22 minute read · June 2, 2020
Using Kafka as a Temporary Data Store in The Data Lake
· Solutions Architect, Dremio
Introduction
Apache Kafka is a streaming platform that allows for the creation of real-time data processing pipelines and streaming applications. Kafka is an excellent tool for a range of use cases. If you are interested in examples of how Kafka can be used for a web application’s metrics collection, read our article Using Kafka for web application metrics collection article. We also have a tutorial demonstrating how Kafka can be used for creating a real-time prediction system from machine learning models: Forecasting air quality with Dremio, Python and Kafka.

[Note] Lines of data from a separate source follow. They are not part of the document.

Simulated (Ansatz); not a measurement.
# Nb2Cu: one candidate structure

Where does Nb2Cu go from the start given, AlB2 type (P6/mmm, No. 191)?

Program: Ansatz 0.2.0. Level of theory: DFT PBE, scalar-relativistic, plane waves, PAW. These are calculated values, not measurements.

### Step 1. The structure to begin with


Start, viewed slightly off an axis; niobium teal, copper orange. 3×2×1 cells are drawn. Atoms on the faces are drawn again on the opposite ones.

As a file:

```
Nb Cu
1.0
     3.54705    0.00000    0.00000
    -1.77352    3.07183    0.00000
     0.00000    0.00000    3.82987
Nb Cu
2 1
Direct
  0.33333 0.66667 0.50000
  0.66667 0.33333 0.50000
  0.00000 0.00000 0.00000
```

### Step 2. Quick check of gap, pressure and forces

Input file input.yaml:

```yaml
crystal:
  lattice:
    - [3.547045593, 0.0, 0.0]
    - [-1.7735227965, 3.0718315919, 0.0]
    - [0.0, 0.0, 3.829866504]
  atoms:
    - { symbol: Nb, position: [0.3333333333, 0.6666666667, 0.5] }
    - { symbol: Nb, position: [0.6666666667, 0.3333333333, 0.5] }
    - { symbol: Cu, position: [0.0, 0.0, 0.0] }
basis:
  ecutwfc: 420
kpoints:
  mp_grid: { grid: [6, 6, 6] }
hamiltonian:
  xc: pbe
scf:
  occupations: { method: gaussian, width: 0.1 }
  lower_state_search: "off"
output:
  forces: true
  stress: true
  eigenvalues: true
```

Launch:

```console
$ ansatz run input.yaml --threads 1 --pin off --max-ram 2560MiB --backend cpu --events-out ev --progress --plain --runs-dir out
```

Kafka is a powerful technique in a data engineer’s toolkit. When you know how and where Kafka can be used, you can improve the quality of data pipelines and process data more efficiently. In this article, we will look at an example of how Kafka can be applied for more unusual cases such as storing data in Amazon S3 and preventing data loss. As you may know, fault-tolerance and durability in data storing are among the crucial requirements for most data engineering projects. So, it is important to know how to use Kafka in a way that meets those needs.
Here we will use Python as the programming language. To interact with Kafka from Python, you also need to have a special package. We will use the kafka-python library. To install it, you can use the following command:
pip install kafka-python
Kafka as a datastore
Kafka can be used for storing data. You may be wondering whether Kafka is a relational or NoSQL database. The answer is that it is neither one nor the other.
Kafka, as an event streaming platform, works with streaming data. At the same time, Kafka can store data for some time before removing it. This means that Kafka is different from traditional message queues that drop messages as soon as they are read by the consumer. The period during which the data is stored by Kafka is called retention. Theoretically, you can set this period to forever. Kafka also can store data on persistent storage, and replicates data over the brokers inside a cluster. This is just another trait that makes Kafka look like a database.
Why then isn’t Kafka used widely as a database, and why aren’t we addressing the idea that this might be a data storage solution? The simplest reason for this is because Kafka has some peculiarities that are not typical for general databases. For example, Kafka also doesn’t provide arbitrary access lookup to the data. This means that there is no query API that can be used to fetch columns, filter them, join them with other tables, and so on. Actually, there is a Kafka StreamsAPI and even an ksqlDB. They support queries and strongly resemble traditional databases. But they are like scaffolds around Kafka. They act as consumers that process data for you after it’s consumed. So, when we talk about Kafka in general and not its extensions, it’s because there isn’t a query language like SQL available within Kafka to help you access data. By the way, modern data lake engines like Dremio can solve this issue. Dremio supports interactions using SQL with data sources that don’t support SQL natively. So, for example, you can persist data from Kafka streams in AWS S3, and then access it using Dremio AWS edition.
Kafka is also focused on the paradigm of working with streams. Kafka is designed to act as the core of applications and solutions that are based on streams of data. In short, it can be seen as a brain that processes signals from different parts of the body and allows an organ to work by interpreting those signals. The aim of Kafka is not to replace more traditional databases. Kafka lives in a different domain, and it can interact with databases, but it is not a replacement for databases. Kafka can be easily integrated with databases and cloud data lake storage such as Amazon S3 and Microsoft ADLS with the help of Dremio.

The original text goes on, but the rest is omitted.